Part of the University of London in Bloomsbury, this small and specialist museum owns more than 80,000 objects (not all are on display), most of which came from the private collection of Sir William Matthew Flinders Petrie.
What is there to see at the Petrie Museum of Egyptian Archaeology?
The Petrie Museum of Egyptian Archaeology is a lesser-known treasure chest of Egyptian and Sudanese artefacts owned by University College London.
Discover a huge collection of ceramics, mummies, coffins, papyrus and stonework which transport you back to Ancient Egypt and Sudan.
Highlights include a dress from 5000BC and other items of clothing, footwear and jewellery, which give an intimate sense of how real people lived thousands of years ago.
Get a closer look at individual items in the museum’s augmented reality kiosks, where visitors can virtually study precious relics.

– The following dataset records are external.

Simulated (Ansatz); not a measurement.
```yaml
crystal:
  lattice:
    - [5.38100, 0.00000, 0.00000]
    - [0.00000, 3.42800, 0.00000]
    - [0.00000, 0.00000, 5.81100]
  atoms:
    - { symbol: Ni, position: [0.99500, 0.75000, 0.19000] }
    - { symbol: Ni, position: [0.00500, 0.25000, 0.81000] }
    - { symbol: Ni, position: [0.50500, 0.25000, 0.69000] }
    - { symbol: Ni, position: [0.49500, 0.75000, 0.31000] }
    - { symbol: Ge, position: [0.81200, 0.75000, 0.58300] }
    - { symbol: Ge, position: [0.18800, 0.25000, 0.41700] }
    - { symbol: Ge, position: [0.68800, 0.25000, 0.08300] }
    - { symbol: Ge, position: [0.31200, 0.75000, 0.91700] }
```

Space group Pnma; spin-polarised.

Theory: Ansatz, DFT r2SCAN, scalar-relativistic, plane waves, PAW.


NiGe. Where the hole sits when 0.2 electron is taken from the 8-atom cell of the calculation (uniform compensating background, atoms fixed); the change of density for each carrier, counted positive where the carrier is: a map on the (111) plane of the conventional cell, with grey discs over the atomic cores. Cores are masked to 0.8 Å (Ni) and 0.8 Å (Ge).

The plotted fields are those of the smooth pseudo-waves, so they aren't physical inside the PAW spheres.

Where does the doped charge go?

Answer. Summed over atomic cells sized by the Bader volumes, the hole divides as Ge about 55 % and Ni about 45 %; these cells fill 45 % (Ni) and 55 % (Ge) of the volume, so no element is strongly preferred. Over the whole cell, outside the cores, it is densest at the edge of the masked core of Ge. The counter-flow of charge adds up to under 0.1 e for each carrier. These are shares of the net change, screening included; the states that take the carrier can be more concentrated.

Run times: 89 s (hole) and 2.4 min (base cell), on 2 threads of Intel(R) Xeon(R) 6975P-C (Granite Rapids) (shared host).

The museum also has an extensive archive that anyone is welcome to delve into – but you will need to book in advance to do so.
How long does it take to go around the Petrie Museum of Egyptian Archaeology?
This is one of London’s smaller museums but with so many detailed and rare artefacts on display, you’ll want to give yourself at least two hours to appreciate it all.
Is it free to visit the Petrie Museum of Egyptian Archaeology?
The Petrie Museum of Egyptian Archaeology is free to visit and you don’t need to book in advance. Check opening times before visiting as it is closed over the Easter and Christmas holiday periods.
Where is the Petrie Museum of Egyptian Archaeology?
The Petrie Museum of Egyptian Archaeology is on the main campus of University College London in Bloomsbury, central London. The museum is on Malet Place.
How do I get to the Petrie Museum of Egyptian Archaeology?
The closest Tube stations are Goodge Street, which is a five-minute walk away, Euston Square, which is a seven-minute walk away, Warren Street, which is an eight-minute walk away and Russell Square, which is a nine-minute walk away.
The closest mainline station is Euston, which is a 10-minute walk away.
Various bus routes run close to the museum.
There are Santander Cycles docking stations on Malet Street and Taviton Street.